DaanVanVugt / h5pickle

Wrapper for h5py with pickle capabilities
MIT License
25 stars 8 forks source link

How to use this with Dask array? #6

Closed rzu512 closed 6 years ago

rzu512 commented 6 years ago

I want something like:

import dask.array as da
x = da.to_hdf5(hdf5_filename, key)
x.compute()

And it would open the file at beginning of computation and close it when the computation graph doesn't have to read the array anymore.

DaanVanVugt commented 6 years ago

Typically I would load the hdf5 object first and then use dask with it. I've created a utility function to automatically wrap a hdf5 dataset into a dask array:

"""Wrap a dask.array around something array-like

This module defines a wrapper, wrap_dask, for array values like h5py.Dataset.
Chunking can be performed automatically or with a user-defined function

Example:
    To create a dask array from a h5py dataset with automatic chunking use:

        wrap_dask(h5py.File('file.h5', 'r')['/x'])

    The chunksize can also be set manually

        wrap_dask(h5py.File('file.h5', 'r')['/x'], chunks=(100,100))

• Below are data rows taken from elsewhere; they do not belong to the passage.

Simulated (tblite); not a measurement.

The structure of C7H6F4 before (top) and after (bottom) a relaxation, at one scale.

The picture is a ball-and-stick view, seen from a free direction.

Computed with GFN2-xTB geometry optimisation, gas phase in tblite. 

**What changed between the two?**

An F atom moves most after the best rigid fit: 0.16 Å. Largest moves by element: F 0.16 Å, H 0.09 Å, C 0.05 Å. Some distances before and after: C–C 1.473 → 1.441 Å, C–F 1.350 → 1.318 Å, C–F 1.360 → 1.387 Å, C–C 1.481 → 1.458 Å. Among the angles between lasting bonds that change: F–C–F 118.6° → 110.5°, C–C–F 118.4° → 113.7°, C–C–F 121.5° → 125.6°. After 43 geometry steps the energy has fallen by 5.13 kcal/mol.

    Finally we can set the threshold for reading later or now, to have some
    control over I/O overhead. For instance, to always read lazily:

        wrap_dask(h5py.File('file.h5', 'r')['/x'], lazy_threshold=0)

"""

import numpy as np
try:
    import dask.array
except ImportError:
    raise NotImplementedError("You need the dask package to use this wrapper")
else:

    def chunk_one_dimension(dims, dim=-1):
        """Define chunking along every but the last dimension of an array.

        This function creates chunks along the whole of the last dimension, i.e.
        an array of shape (10,20,1000) would get chunks of size (1,1,1000).

        Args:
            dims (tuple): A tuple of sizes along each dimension, like a.shape
            dim (int): Which dimension to create the chunk along (the last by default)

        Returns:
            tuple: Chunk size
        """
        chunksize = [1 for d in dims]
        chunksize[dim] = dims[dim]
        return tuple(chunksize)

    def dask_wrapper(lazy_threshold=10000, chunks=chunk_one_dimension, **kwargs_1):
        """Return a function wrapping an array with dask.array with specified args"""
        def wrap_dask(value, **kwargs_2):
            """Wrap an array with dask.array, immediately if it's small or lazily if it's large.

            Create a delayed array from some input.
            The input should have a .shape property (like np.array)

            Args:
                value: Which input to wrap. Could be h5py.Dataset or other source
                lazy_threshold (int): Minimum size of array to lazy-load. Otherwise load now
                chunks: Tuple of chunk sizes or function to determine chunk size
                *args, **kwargs: passed to dask.array.from_array

            Returns:
                dask.array object
            """
            kwargs = {}
            if callable(chunks):
                kwargs['chunks'] = chunks(value.shape)
            else:
                kwargs['chunks'] = chunks
            if 'name' in kwargs_2: kwargs['name'] = kwargs_2['name']

            # If it is a 'small' array read it directly, otherwise just pass the input
            if np.prod(value.shape) < lazy_threshold:
                return dask.array.from_array(np.asarray(value), **kwargs)
            else:
                return dask.array.from_array(value, **kwargs)
        return wrap_dask

I hope this helps.